University of Tokyo professor Ayako Abe has won the prestigious Saruhashi Award, which honors female scientists for extraordinary contributions to natural science, for her research into climate change and global warming models.

Abe, 49, who specializes in climate change modeling at the university's Atmosphere and Ocean Research Institute, was commended for her accurate projections of the world's shrinking ice sheets, a factor widely attributed to rising global temperatures that many fear will have a catastrophic impact on sea levels.

The prize is awarded annually by the Association for the Bright Future of Women Scientists.

"Our mission is to persuade those skeptical about global warming that the phenomenon is actually occurring by building up scientific data," said Abe, who is also a member of the U.N. Intergovernmental Panel on Climate Change's team drafting a fifth report on global warming.
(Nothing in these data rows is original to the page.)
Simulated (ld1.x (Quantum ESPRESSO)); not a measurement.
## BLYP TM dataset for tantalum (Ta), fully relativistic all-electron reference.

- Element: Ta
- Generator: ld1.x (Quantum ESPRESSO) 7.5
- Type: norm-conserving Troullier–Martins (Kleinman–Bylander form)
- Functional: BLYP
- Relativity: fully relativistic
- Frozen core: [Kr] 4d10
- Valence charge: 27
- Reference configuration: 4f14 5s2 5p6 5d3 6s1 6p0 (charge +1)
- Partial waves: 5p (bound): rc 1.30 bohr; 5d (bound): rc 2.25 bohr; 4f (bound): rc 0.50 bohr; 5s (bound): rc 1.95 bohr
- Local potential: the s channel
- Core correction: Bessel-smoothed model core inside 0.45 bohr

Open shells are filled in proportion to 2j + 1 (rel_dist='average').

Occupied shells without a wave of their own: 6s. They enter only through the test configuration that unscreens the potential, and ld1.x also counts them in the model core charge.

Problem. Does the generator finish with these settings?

Abe, a Tokyo native, developed an interest in Earth sciences after reading a book on the subject while in junior high school. "The Earth does not appear to change, but it does so significantly. I wanted to learn about the mechanisms," she explained.

She went on to enroll at the University of Tokyo, where she began studying geological layers. But she found the field less than scintillating and briefly gave up on her dream of becoming a scientist.

After considering a career in journalism, however, she ultimately realized she wanted to focus on a different scientific field and resumed her studies at the university, changing her major to geophysics.

She later studied climate system modeling techniques at the Swiss Federal Institute of Technology in Zurich.

"Research on climate models is relatively new," she said. "It is important to integrate ideas from various fields in a balanced way."